The amendments would address deficiencies in IAS 19 by requiring entities:
·         to account immediately for all estimated changes in the cost of providing these benefits and all changes in the value of plan assets (often referred to as removal of the ‘corridor’ method);
·         to use a new presentation approach that would clearly distinguish between different components of the cost of these benefits; and
·         to disclose clearer information about the risks arising from defined benefit plans.

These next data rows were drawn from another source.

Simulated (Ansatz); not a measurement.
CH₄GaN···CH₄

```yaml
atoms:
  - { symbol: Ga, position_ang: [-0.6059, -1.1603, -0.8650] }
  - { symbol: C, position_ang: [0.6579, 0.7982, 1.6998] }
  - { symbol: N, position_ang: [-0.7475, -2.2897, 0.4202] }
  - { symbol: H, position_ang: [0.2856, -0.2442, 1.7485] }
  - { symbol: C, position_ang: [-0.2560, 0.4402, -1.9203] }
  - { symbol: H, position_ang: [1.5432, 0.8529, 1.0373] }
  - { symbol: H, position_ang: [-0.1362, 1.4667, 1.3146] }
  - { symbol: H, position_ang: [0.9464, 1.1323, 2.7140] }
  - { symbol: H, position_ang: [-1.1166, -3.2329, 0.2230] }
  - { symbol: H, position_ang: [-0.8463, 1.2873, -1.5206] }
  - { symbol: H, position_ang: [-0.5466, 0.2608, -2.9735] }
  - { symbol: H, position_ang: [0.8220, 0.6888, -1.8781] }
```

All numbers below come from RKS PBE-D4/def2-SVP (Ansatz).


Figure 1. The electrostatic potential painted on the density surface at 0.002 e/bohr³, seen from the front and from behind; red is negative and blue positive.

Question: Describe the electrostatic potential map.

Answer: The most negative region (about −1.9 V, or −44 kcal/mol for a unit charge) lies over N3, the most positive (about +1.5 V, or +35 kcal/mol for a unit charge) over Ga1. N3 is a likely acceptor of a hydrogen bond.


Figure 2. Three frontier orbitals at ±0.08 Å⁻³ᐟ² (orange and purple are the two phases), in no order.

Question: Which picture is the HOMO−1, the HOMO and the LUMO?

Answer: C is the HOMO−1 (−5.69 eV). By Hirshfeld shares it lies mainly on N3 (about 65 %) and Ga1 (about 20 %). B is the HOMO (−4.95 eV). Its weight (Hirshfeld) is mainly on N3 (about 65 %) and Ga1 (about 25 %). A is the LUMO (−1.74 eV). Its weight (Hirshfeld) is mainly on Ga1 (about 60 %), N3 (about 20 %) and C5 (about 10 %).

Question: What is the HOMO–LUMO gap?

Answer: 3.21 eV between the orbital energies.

The proposals have been developed following a rigorous and comprehensive due process. A discussion paper Preliminary Views on Amendments to IAS 19 was published for public comment in 2008 with 150 comment letters received. The Board then met on 13 occasions to consider the responses and further refine the proposals, seeking input from a broad range of interested parties (including the IASB’s Employee Benefits Working Group). The Board and staff will undertake further outreach during the comment period to ensure that the views of all interested parties are taken in to consideration.
Introducing the exposure draft, Sir David Tweedie, Chairman of the IASB, said:
IAS 19 was inherited from our predecessor body and an overhaul of pensions accounting is long overdue. The proposals, if adopted, will significantly improve the transparency and comparability of pension obligations.
We now seek input from interested parties in order to refine the proposals further, with the aim of publishing a final standard in 2011.